Chipotle’s latest earnings performance is likely to test investor patience, especially that of its largest one Pershing Square Capital Management, a $9 billion hedge fund run by William Ackman that has a 10 percent stake in the chain.

Under pressure from Ackman and other investors, Chipotle has revamped its board and management, strengthened its food safety and gave away millions of dollars in free food. In November, founder and Chief Executive Steve Ells said he would step aside after failing for two years to rescue sales and the company’s reputation.

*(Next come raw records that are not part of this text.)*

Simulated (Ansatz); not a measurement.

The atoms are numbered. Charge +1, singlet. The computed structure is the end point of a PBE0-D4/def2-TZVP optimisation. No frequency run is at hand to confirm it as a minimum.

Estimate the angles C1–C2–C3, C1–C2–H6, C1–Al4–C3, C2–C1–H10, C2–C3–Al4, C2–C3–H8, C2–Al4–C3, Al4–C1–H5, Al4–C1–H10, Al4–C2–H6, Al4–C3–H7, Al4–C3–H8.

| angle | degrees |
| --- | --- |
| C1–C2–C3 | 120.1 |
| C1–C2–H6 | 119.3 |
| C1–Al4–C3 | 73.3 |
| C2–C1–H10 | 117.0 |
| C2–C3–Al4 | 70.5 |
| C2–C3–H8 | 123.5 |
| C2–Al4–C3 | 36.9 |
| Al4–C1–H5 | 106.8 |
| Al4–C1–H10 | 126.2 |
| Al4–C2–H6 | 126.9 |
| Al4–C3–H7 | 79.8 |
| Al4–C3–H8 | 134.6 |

Sales at Chipotle restaurants open at least 13 months rose 0.9 percent for the fourth quarter as lower traffic figures partially erased the gain from menu price increases.

To tackle declining footfall and weak sales, executives outlined plans to launch a loyalty program at mid-year and to redesign restaurants to accommodate mobile orders, delivery and catering.

Net profit was $43.8 million, or $1.55 per share.

Excluding a 21 cent per share gain related to U.S. tax changes, Chipotle beat Street’s profit view by 2 cents, according to Thomson Reuters I/B/E/S.

Restaurant level operating margin increased to 14.9 percent, up from 13.5 percent a year earlier, but still significantly lower than peak margins of 28 percent.

Revenue jumped 7.3 percent to $1.1 billion, to match Wall Street’s view.

Chipotle forecast 2018 same-store sales in the low single-digit percentages and said it would open 130 to 150 new restaurants.

It estimated an effective tax rate for 2018 of between 30 and 31 percent, versus the 39 percent it previously expected.

The lower tax rate would result in savings of $40 million to $50 million in 2018. It plans to invest more than one-third of those savings in employee benefits, including one-time cash bonuses of up to $1,000 for crew and managers.

The chain is still searching for a new CEO to replace Ells, who has been alone at the helm since co-CEO Monty Moran was ousted in 2016.